"Quiet Dell" (Scribner), by Jayne Anne Phillips

In the 1930s, a man who called himself Cornelius O. Pierson began to correspond with a 45-year-old widow struggling to raise three young children in suburban Chicago. She had written to a matrimonial bureau — the Depression-era version of online dating — seeking someone with whom she might find "true friendship, fidelity and matrimony."

Pierson, whose real name was Harry Powers, had represented himself as a wealthy, college-educated civil engineer and widower, although he was married at the time. A little more than six months after the couple found each other through the lonely hearts ads, Asta Eicher and her children were dead, brutally murdered by a con man who preyed on widows, then drained their bank accounts.

As a young girl growing up in West Virginia, Jayne Anne Phillips had heard about the sensational murder case from her mother. In her new novel, "Quiet Dell" — the name of the rural town where the slayings happened — she reconstructs the gruesome killings that had haunted her for decades.

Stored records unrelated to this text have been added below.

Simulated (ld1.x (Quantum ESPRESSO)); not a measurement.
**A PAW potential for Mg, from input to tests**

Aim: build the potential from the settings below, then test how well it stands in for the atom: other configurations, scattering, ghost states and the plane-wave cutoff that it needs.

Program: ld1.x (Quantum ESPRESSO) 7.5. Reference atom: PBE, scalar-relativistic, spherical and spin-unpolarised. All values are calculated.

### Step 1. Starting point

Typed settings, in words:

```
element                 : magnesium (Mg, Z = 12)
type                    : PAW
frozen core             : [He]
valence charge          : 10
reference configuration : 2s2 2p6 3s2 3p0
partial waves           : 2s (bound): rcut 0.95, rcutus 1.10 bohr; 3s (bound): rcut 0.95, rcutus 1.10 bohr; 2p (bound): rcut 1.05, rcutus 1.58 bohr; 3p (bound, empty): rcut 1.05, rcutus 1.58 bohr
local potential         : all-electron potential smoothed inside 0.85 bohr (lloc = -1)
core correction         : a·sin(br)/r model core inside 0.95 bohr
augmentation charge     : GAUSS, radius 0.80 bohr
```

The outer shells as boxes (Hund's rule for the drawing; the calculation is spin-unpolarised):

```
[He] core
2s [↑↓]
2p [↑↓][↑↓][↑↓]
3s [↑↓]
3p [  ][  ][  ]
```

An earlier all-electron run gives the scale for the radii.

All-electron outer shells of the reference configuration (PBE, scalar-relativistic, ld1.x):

It is an extraordinary achievement, a mesmerizing blend of fact and fiction that borrows from the historical record, including trial transcripts and newspaper accounts, but is cloaked in the shimmering language of a poet.

An award-winning writer perhaps best known for her story collection "Black Tickets," Phillips does not alter the basic facts of the crime. But the inner lives of the characters and their relationships have been wholly imagined. In addition, she creates four fictional characters, including a sexually adventurous newspaper reporter and her gay newspaper colleague, who exchange Hepburn and Tracy-worthy banter. There is also a winsome street urchin who could have stepped out of a Dickens novel.

Of all the finely drawn characters — including one of fiction's best dogs, a feisty little bull terrier named Duty — Phillips was clearly most affected by the plight of Powers' youngest victim, 9-year-old Annabel Eicher, to whom she dedicates the book.

As the novel opens, Annabel has written a pageant for her siblings to perform at what would be their last Christmas together. Her mother worries out loud to a friend that the precocious Annabel may be too imaginative for her own good. As the narrative rolls toward its terrifying conclusion, Annabel will manage, in a figurative way, to soar above the dark story, just as Phillips does in her sepia-tinted tribute to her West Virginia roots.